Tidings of Great Joy

I’m still ten feet from the classroom door, my arms full of musical instruments, when the potent smells of cuisine from Mexico, Iraq, and Afghanistan accost me. Nine AM is a little early for raw onions and garlic, coriander and cumin, but today is the Christmas party and the beautiful women I am about to meet in this room have spent hours preparing their best and most festive dishes. My son Jonathan teaches an English class for adult immigrants, and he has invited me to share some different musical instruments and to sing for them the Christmas carols that are part of our celebration of this holiday.

Each day 40 adults, many of them refugees, enter Jonathan’s classroom eager to learn the language that will help them unlock their dreams of freedom and prosperity in their new home. As I look around the room I notice most are women, some wearing headscarves, and all dressed professionally. They take this opportunity seriously, grateful for the chance their new country is giving them to improve their lives. One smiling woman tells me she is from Afghanistan; another man cheerfully corrects my pronunciation when I repeat the name of his country, Iraq. They tell me what a wonderful teacher my son is, and I beam with pride as I see him living CrossWise, reaching out a hand to help these men and women, most older than he, with the difficult transitions they are experiencing as newcomers to our nation.

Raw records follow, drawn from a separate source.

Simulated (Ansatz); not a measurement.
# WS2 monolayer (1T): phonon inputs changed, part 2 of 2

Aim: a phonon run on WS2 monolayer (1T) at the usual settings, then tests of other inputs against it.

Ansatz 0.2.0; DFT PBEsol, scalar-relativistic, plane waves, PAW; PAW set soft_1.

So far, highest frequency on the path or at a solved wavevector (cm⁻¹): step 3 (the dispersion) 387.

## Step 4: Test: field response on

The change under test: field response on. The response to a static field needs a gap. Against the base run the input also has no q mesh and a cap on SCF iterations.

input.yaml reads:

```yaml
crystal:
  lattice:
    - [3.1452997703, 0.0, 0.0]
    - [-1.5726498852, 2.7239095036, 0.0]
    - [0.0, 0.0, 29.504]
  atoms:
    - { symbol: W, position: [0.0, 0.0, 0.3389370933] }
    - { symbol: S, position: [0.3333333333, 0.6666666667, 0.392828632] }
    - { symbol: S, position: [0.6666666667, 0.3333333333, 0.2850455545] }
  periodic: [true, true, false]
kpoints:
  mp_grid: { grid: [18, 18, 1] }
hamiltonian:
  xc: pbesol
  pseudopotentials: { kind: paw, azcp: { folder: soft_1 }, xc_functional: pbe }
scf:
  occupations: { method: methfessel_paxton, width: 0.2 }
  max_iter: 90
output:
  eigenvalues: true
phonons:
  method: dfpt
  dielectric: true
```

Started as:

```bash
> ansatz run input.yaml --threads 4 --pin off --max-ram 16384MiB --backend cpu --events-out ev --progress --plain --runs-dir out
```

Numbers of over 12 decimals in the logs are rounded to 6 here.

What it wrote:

The preprinted Christmas word scramble Jonathan is using as a warm-up activity today contains words like elves, Santa, stockings, reindeer. I laugh as I see him trying to explain mistletoe and what it is used for. I delight to hear the class, in accents from around the world, pronounce in unison the word, “Grinch.” Today’s vocabulary words are the seasonal terms these men and women will read in advertisements, see on television, and hear from their children. I’m a little sad, but not surprised, that words like stable, manger, and Savior are missing.

But this is, in part, why I’ve come. I’ve brought a dulcimer and banjo, traditional American instruments, and Jonathan accompanies me on guitar while we teach Christmas carols to his students. As I watch their earnest faces following along on the lyric sheets, trying their best to comprehend what they are singing, I have to deliberately steel myself against the emotion I am feeling or I will never be able to get through the songs. I’m hoping something upbeat will help to set the right tone of celebration.

When they hear the opening chords of “Joy to the World,” they all break into grins at the cheerful sound of the banjo. As I play “Away in a Manger” on the dulcimer, I’m happy to be singing to them about my little Lord Jesus asleep on the hay. A bit surprised, I smile when women wearing hijabs whip out their iPhones to capture the excitement of their beloved teacher and his mom singing Christmas carols for them.

Watching these gracious foreigners who are relishing the freedom they’ve found in this country, I recall our trip to the Middle East in the months following the Arab Spring. Most shocking to me was the squalor and chaos of Cairo, and that indelible image helps me to visualize a bit of the kind of hell many of these men and women have escaped from.

But it is when we start, “O Little Town of Bethlehem” that I find it difficult to maintain my composure. When we were in Bethlehem, we walked through bleak urban rubble of the Palestinian territories on our way to the Church of the Nativity, the literal place on earth where the little Lord Jesus lay asleep on the hay. Passing a very non-scenic overlook, our guide pointed out that this was the site of the Shepherd’s field. It is where the angel and heavenly host appeared and made the most important announcement in history:

Do not be afraid, I bring you good news of great joy that will be for all the people. Today in the town of David a Savior has been born to you; he is Christ the Lord…. Glory to God in the highest, and on earth peace to men on whom his favor rests. – Luke 2:10-14

Today as I sing about the little town that I walked in 2000 years later, I can’t help but think about the difficulty of the lives of the people who live in so many war-torn parts of the world, and about the peace that eludes them. I think of Jesus, the Prince of Peace who came to earth because he loves us and wants to give us a peace that passes understanding. I see the brave men and women before me yearning to live free, and I can’t help but hope that that will include spiritual freedom as well.

My heart is full as we sing to them about a holy night, a night divine, the night of our dear Savior’s birth, when he appeared and gave the world a thrill of hope. Today, I rejoice in that hope. As the words of the Christmas carols containing the gospel are literally on their lips and in the lyric sheets in their hands, I find myself praying that God would give them ears to hear and a heart to respond to these tidings of exceeding great joy.